Teacher of the Year Greg Finch: Christian education may be the last best hope for America, Western civilization
Many of us hear a divine calling in our prayers. Greg Finch actually heard his with his ears.
After finding his passion for history in college, and earning multiple degrees in it, he still hadn’t…
Many of us hear a divine calling in our prayers. Greg Finch actually heard his with his ears.
After finding his passion for history in college, and earning multiple degrees in it, he still hadn’t found his calling. Then in 2001, at his daughter’s Summit Christian Academy in Lee’s Summit, Missouri, he heard the expanding school’s administrator appeal for qualified, God-fearing teachers in science, math, English – and history.
“Ka-blam!” he says. “Like lightning from Heaven, I instantly knew then my true calling for life, with clarity!”
And now on Saturday, the history, geography and government teacher will hear his name called as one of 12 Christian Teachers of the Year for 2022 at The Herzog Foundation Excellence in Christian Education Awards Gala in Washington, D.C.
It’s an amazing, providential ascension for one who, after enlisting in the Army at 19 and afterward working in his father’s business, didn’t even enter college until age 30. It was there that his heart “was mysteriously drawn to history.”
Or maybe not so mysteriously, after what he characterizes as lackluster lessons in a public high school that sought good coaches who could teach history, rather than the other way around.
Finch has now become a teacher who brings students to Christ and history to life.
In fact, through a relationship with the owner of an area Civil War-era home, Finch has taken his students into actual slave quarters – and through time, with gloved inspections of priceless family letters dating back to the 1860s. Students hand-copied and preserved the letters, while suspensefully following the life of one Civil War youth whose correspondence led all the way to World War I.
“As they were transcribing, it became clear that we were seeing a story unfold,” Finch says. “And we did it chronologically, from the oldest letters to the newest. And it was like watching a beautiful motion picture, but you didn’t know how it was going to end.
“It was like a serial cliffhanger, because every day when the bell rang, they actually, literally were sad.”

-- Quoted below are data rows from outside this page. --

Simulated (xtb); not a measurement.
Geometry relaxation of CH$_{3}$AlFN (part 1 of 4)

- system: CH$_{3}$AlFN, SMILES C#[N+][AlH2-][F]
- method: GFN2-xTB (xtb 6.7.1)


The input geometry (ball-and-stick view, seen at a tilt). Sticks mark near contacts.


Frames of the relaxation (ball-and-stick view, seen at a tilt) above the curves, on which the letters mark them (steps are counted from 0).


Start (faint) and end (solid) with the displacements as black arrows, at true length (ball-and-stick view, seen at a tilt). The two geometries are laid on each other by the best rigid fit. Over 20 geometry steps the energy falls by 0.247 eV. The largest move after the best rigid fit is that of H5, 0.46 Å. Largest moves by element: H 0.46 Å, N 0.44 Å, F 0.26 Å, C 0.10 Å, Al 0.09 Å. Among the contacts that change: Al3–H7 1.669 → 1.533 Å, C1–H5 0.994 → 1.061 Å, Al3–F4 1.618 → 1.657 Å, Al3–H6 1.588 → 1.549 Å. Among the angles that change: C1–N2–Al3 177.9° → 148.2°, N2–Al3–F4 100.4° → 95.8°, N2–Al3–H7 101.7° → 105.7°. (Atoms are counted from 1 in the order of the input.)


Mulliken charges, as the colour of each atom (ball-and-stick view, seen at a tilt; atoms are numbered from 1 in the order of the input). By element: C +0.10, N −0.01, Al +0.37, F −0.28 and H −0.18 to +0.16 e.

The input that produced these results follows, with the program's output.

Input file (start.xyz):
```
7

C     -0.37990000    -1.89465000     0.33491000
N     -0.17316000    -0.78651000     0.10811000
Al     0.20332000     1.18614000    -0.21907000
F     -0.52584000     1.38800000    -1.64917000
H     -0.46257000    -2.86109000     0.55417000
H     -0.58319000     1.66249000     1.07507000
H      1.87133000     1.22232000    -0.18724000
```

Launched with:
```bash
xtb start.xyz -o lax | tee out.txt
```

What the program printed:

Finch’s former students involved in the letter project remember it as much as anything they learned from him. “If I had taught from a textbook or lecture format, it wouldn’t have been a tenth as meaningful.”
But it’s a relationship with Jesus that’s at the core of Finch’s teaching.
“An effective teacher must, first and foremost, acknowledge the Source of all learning,” he says. “I drench every lesson in God’s Word and prayer.”
His divine calling over that microphone so many years ago still echoes today, as evidenced by a letter recommending him as a Christian Teacher of the Year.
“Greg’s commitment to academic excellence, godly character, and his unique giftedness as a teacher to see every student succeed is top-notch,” writes Chris L. Williams, senior pastor of Fellowship Church in nearby Greenwood, Missouri.
If he couldn’t teach in a Christian school, Finch says he wouldn’t teach at all.
“I have the credentials to teach in a variety of settings, but I couldn’t do it apart from God. I just couldn’t,” he told The Lion, a publication of the Herzog Foundation. “Honestly, I would not be able to teach in any other setting. This is what God has called me to. It’s what he created me to be. But if I had to teach history as just a disjointed bunch of names and dates, I couldn’t do that.
“History has a context, and teaching in a Christian School allows me the freedom to explain that context, to reveal that context, that God has a huge plan for history. And we’re part of that plan. The students are, and I am, and we’ve been created, to quote Esther, ‘for just such a time as this.’
“You know, the culture just throws garbage at our students, and I get to correct some of that and show them what was actually said or written. And that’s a thrill for me.”
Indeed, on his students’ tour of the Capitol Rotunda in Washington, Finch says a guide misidentified a famous painting there as the “wedding” of Pocahontas. It’s actually of her baptism, which Finch informed the sadly uninterested guide. That evening at the hotel, Finch brought the mistake up to his students.
“I said, ‘Why do you think the tour guide is not wanting us to understand about Pocahontas and her baptism?’ And of course, they know the answer, right? There’s a suppression of truth right now about our history, and a rewriting of history.”
Yet, this is a promising time for Christian education, and a trying time for the nation. And the convergence of those two phenomena may not be a coincidence.
“You cannot cut morality away and hope to educate anybody, no matter how smart a curriculum might be intellectually. Without that moral edge, we’re lost. The Christian school is the last best hope for Western civilization, the last best hope for America,” Finch says.
For all these reasons and more, Finch’s reputation has stretched far beyond the region and even Christian circles. A Summit Christian Academy alumnus recently was asked at Massachusetts Institute of Technology orientation to name his most influential teacher. “Mysteriously,” Finch says, it was him.
Or maybe not so mysteriously.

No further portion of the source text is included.